It’s one thing to read a laundry list of actions that freelance writers could take to keep their writing business afloat during the current weak economy, which has hit the publishing industry especially hard.
It’s another thing to read what people are actually doing. Here’s first-person advice from a handful of freelancers who answered a question I posed on LinkedIn asking what they’d recommend doing to beat the bad economy.
Utah freelance writer and editor Melissa Mayntz suggests using free resources whenever and wherever you can find them, including checking out the library for newspapers, magazines and book. She also advises conducting interviews by phone or email to avoid travel time and the cost of gas, and sending queries via email to save paper – something many if not all freelancers probably already do. Some of Mayntz’s suggestions are downright frugal: “Go outside the home to work,” she says. “Use the free Internet access, heat and other facilities at a library, college lounge or other space where you can work.”
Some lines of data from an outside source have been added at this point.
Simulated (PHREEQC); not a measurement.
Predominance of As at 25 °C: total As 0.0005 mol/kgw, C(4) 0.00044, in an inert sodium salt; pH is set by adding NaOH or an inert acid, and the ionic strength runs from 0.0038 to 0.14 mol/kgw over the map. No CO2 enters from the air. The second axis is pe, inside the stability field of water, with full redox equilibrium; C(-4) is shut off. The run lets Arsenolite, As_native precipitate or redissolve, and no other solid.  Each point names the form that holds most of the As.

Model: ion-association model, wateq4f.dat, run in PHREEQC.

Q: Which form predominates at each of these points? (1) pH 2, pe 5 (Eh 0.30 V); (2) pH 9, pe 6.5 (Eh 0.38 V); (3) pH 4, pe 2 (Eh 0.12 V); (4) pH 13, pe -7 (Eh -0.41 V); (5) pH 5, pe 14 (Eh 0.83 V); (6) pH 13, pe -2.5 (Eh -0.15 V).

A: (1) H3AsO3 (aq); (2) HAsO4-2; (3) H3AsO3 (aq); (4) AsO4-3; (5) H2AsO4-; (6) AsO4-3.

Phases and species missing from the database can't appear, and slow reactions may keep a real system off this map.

If you love books and don’t want to stop buying them, Joy Matkowski, a Harrisburg, Pennsylvania, copyeditor and proofreader, suggests selling old books online and making enough profit “to order all the books you crave.”
David Gargaro, a self-employed consulting editor in Toronto suggests reviewing your cell phone plan. “Discuss it with the customer service people to find a better plan based on your actual needs,” Gargaro says. “By switching to a new plan, I now save $20 per month, and I get the same service.”
Bill Bucy is using research and reporting skills learned from years spent as a reporter and editor to supplement his income working for a private investigation firm. On the pro side, you can do it from anywhere. On the con side, it’s often drudgery and “demands greater precision than required for 95 percent of honest journalism,” he says. “That’s because our clients (law firms) must rely on what we send them 100 percent and their clients (large corporations) have tens- or hundreds – of millions on the line.” On the other hand, it can be fun. “A multimillionaire was ducking me so I looked up his family members and started calling them, politely, but persistently,” Bucy says. “Eventually, he called me because his mother wanted me off her back.”
Linda Formichelli is dealing with the economy by spending more on her business, not less. Formichelli, a Boston freelance writer and book author who blogs at The Renegade Writer, recently started paying a service to transcribe her phone interviews. “I paid $350 last month, but I also used the saved time to write a query that brought in more than $2,000,” Formichelli says. And she hasn’t foregone her daily mocha at Borders. “Not to say I waste money, but I consider frivolities like transcribing services and coffee to be essential to helping me work better and make more money,” she says. To add to her income, Formichelli recently started a phone mentoring service for writers.
You can read a complete transcript of the Q&A here.
What are some of the more creative things you’re doing to maintain or build your writing business in the face of the weak economy?
Toni Shrader says
I also use the library. It is something I had to do in the beginning and now consider it just a part of my research and writing arsenal. We have a relatively small library compared to larger towns, (I live in a town of about 9800) so getting computer time is not much of a problem. It is also a college town, but the college supplies research computers for their students, so the amount of students requesting library computer access is small….anyhow…going back to the basic fundamentals is what we all need to start doing nowadays, and being frugal is just a start in the right direction.